Extraction Flags
The following are all the flags that can be defined in a partner's definition.json regarding extraction.
showCategoriesInDetails
Description: tenant will show categories inside article details pages if true
Location: Configuration
Values: true, false
Example:
"showCategoriesInDetails":"true"
detailsLinksTarget
Description: All article details links are set as the flag defines
Location: Configuration
Values: _self, _blank,...
Example:
"detailsLinksTarget":"_self"
queryParamsWhitelist
Description: Articles that uses query params and needs to be extracted by boiler. For example: https://www.planet.fr/magazine-hilarant-ils-racontent-leurs-pires-anecdotes-dans-un-aeroport.1675963.6553.html?page=0%2C2 ← the query param is page
Location: Configuration
Values: the query param itself
Example:
"queryParamsWhitelist": "page"
allowJavascriptLoad
Description: For section mosaic content loaded with JavaScript, include the flags one by one, checking each individually. If unsuccessful, try with the next one until you use the three simultaneously.
Location: Configuration
Values: True/False
Example:
"allowJavascriptLoad":"true",
"alibabaWaitPageOpen":"true",
"allowExternalJavascriptLoad":"true",
appendRelevantTagsInfo
Description: The flag stores the relevantTags like if they where a meta extracted with a metadataProvider by putting relevant tags in this customDimensionsMeta. When enabled, the HTMLDocumentProcessor.java sanitizes HTML.
Location: Configuration
Values: True/False
Example:
"appendRelevantTagsInfo" : BOOLEAN
articlePathLastParts
Description: If an article path is short, this flag is used to define the minimum words of the last part of the article and check whether it's an article or not.
Location: Configuration
Values: String (setting a numerical value)
Example:
"articlePathLastParts": "1"
articlePathParts
Description: Defines the patterns to use to check whether a page is an article or not.
Location: Configuration
Values: Pattern
Example:
"articlePathParts":"2"
blacklistedUrlPatterns
Description: Defines blacklisting content based on URL patterns. IMPORTANT: Just considers the path, not the domain or the protocol. Important to take in consideration this string is a PATTERN.
Location: Configuration
Values: String
Example:
"blacklistedUrlPatterns": "/*/loteria-grossa-cap-any.shtml**"
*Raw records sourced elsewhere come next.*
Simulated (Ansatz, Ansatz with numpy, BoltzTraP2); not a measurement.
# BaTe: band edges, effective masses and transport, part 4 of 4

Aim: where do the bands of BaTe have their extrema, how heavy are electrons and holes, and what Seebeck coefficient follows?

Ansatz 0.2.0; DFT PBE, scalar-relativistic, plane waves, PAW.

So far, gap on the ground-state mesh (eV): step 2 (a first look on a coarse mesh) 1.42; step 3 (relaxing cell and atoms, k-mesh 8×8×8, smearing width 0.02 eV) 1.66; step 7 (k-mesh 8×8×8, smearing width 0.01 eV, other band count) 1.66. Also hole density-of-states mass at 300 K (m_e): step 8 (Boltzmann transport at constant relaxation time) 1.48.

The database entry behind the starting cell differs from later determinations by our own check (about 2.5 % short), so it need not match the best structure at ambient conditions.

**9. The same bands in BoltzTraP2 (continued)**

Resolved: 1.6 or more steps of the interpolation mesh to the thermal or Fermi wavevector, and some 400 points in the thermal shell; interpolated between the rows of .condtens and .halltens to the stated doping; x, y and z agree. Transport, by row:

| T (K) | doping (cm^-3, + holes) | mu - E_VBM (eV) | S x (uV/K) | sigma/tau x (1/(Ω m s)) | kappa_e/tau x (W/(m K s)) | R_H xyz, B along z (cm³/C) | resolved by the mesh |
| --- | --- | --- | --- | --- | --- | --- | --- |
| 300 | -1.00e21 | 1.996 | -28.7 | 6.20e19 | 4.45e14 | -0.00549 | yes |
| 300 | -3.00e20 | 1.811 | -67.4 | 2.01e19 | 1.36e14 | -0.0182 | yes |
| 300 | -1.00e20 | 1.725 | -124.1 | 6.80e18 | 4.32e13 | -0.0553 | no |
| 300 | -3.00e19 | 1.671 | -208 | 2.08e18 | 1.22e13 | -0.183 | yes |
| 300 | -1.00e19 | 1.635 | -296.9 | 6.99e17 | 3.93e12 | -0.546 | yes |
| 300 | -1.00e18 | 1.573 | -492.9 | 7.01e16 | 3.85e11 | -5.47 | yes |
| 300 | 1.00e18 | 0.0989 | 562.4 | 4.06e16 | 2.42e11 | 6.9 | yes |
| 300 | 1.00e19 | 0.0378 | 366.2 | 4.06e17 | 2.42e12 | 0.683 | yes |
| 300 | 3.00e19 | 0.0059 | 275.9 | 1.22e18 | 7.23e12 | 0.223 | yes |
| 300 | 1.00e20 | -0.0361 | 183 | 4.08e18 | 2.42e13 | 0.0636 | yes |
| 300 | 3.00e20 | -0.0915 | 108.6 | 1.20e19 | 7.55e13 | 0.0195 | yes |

boilerEnableSecureConnections
Description: Enables the secure connections on the Boilerpipe for articles. If the customer is strictly on HTTPS protocol, then this flag must be used.
Location: Configuration
Values: True/False
Example:
"boilerEnableSecureConnections": "true"
boilerpipeFetcher
Description: Adds a custom RSS fetcher for the boilerpipe.
Location: Configuration
Values: String
Example:
"boilerpipeFetcher": "tenantRssFetcher"
boilerpipeIgnoreInlineImageDimensions
Description: When enabled, returns IGNORE_INLINE_DIMENSIONS_MEDIA_FILTER in the media filter within the image document SAX processor.
Location: Configuration
Values: True/False
Example:
"boilerpipeIgnoreInlineImageDimensions":"true"
cleanerFetcherBlacklist
Description: Defines the blacklist for the cleaner fetcher if it's selected as the boilerpipe fetcher.
Location: Configuration
Values: String
Example:
"cleanerFetcherBlacklist":".aside-inner, .block.comments"
copyFirstRowOnTableSplit
Description: When enabled, considers the first row of the table - and not the header - as table content.
Location: Configuration
Values: True/False
Example:
"copyFirstRowOnTableSplit": true
cronRefresh
Description: Defines the frequency of section reloads according to cronmaker.
Location: Configuration
Values: Numerical
Example:
"cronRefresh":"0 0/3 * 1/1 * ? *"
deactivated
Description: If the following flag is set to true, it will deactivate the Marfeel version and enable the classic version. It is mostly used by Marfeel's Monetization for internal investigations.
Values: True/False
Example:
"deactivated":true
defaultTopMediaMediaSelectorStrategy
Description: Selects the Top Media based on a specified option. The available options are included in MediaSelector.java in Gutenberg.
Location: Features
Values: String. The possible values for this feature are the following:
- DETAIL_OR_HINT - This is the default value. With this strategy Marfeel first tries to extract the image from the customer's article details, before moving on to the section mosaic.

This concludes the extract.